By Henry Akubuiro
Born on July 13 1934, legendary Nigerian writer, Prof Wole Soyinka, turns 90 today. Soyinka’s life is a testament to transcendental literature and dogged social activism. In 1986, Professor Soyinka made history as the first African Nobel laureate, winning the Nobel Prize in literature. It was a global validation of his prodigious talent.
Soyinka is best known as a dramatist, but his rich oeuvre teems with outstanding works of poetry, fiction and non-fiction. He attended the University College, Ibadan (now the University of Ibadan) before graduating in 1958 with a degree in English from the University of Leeds, England. His return to Nigeria birthed a private theatre group and the classical play, A Dance of the Forest, which was produced 1960 for Nigeria’s independence celebrations and later published in 1963. Steeped in satire, the play lampoon’s the new nation and reminds all that, compared with the past era, it is no longer a golden age.
Soyinka’s writings, whether drama, poetry or fiction, portray, in varying degrees, an iconoclastic bent, though some are modeled after everyday characters encountered in workaday life. Westernised school teachers are piloried in The Lion and the Jewel (1963), the upstart preachers disparaged in The Trials of Brother Jero (1963) and in Jero’s Metamorphosis (1973). Soyinka’s distinctive dramaturgy is a blend of elevated language steeped in social consciousness and an appropriation of Western dramatic tradition mixed with his indigenous Yoruba folklore and religious practices.
Other cerebral plays of his include The Strong Breed (1963), Kongi’s Harvest (1967), The Road (1965), From Zia, with Love (1992), and King Baabu (2002), a work that parodies the Nigerian despot, Sani Abacha, and the Nigerian society. Highly prolific, Soyinka is the author of the play, Madmen and Specialists (1971), Death and the King’s Horseman (1975), which was recently adapted into a movie, and The Beatification of Area Boy (1995).
Soyinka also made a name as a literary journalist, co-editing the much-talked about literary journal, Black Orpheus. He has spent a large chunk of his time as a university lecturer, teaching literature and drama in universities across the world. He has published less poetry volumes compared to drama, but most of them have become a staple in literature class. These include Idanre, and Other Poems (1967) and Poems from Prison (1969; republished as A Shuttle in the Crypt, 1972), Mandela’s Earth and Other Poems (1988); and Samarkand and Other Markets I Have Known (2002). He has also written the following novels: The Interpreters (1965), Season of Anomy (1973), and Chronicles from the Land of the Happiest People on Earth (2021).

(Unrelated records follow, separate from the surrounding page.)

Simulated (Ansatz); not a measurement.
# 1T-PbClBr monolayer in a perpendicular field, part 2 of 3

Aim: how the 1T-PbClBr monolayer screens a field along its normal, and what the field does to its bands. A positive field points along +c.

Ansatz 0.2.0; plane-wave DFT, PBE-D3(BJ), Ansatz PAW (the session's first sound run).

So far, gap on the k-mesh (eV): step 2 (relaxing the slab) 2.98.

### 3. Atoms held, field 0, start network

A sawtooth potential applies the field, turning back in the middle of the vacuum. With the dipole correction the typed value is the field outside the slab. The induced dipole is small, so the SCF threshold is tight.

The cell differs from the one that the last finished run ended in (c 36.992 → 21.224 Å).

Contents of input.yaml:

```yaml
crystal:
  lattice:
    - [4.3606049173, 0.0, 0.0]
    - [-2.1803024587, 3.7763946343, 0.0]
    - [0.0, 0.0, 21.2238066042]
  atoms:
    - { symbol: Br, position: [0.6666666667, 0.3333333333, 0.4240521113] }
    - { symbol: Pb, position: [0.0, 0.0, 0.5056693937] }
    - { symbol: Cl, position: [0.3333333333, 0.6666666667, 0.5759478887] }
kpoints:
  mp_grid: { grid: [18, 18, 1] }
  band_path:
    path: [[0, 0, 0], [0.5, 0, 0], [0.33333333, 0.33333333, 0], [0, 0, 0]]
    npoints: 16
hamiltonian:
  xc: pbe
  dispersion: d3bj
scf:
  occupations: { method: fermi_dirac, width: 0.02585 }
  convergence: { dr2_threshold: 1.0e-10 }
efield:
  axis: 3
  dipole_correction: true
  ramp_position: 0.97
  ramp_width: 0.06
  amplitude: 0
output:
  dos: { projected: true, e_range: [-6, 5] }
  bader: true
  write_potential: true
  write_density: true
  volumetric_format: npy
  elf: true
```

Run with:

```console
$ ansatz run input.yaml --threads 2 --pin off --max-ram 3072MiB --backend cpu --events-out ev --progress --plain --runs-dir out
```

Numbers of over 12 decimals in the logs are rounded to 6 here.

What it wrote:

Soyinka’s political activism earned him a jail sentence in 1967–69 for vociferously condemning the Nigeria Civil War. That experience gave birth to The Man Died (1972), a prose account of his arrest and imprisonment for 22 months.
As a literary critic, he has published Myth, Literature, and the African World (1976), a collection of essays that assess the artistic role and its relationship with Yoruba mythology and symbolism. Soyinka is considered the patron saint of the Yoruba god of iron, Ogun. Another of his critical works is Art, Dialogue, and Outrage (1988), thematically concerned with society, art and culture. There is also The Open Sore of a Continent (1996) and The Burden of Memory, and the Muse of Forgiveness (1999).
His autobiography, Aké: The Years of Childhood, was published in 1981; Ibadan: The Penkelemes Years: A Memoir, 1946–1965, published in 1994), and an updated memoir, You Must Set Forth at Dawn, in 2006.
The Abacha junta that held sway in 1993-98 forced him to flee Nigeria following his campaign to return Nigeria to a democratic path. He has been involved in political groups, such as National Democratic Organization, the National Liberation Council of Nigeria, and Pro-National Conference Organisations (PRONACO). To this day, he has continued to function as a consummate dramatist, writer, and a social critic.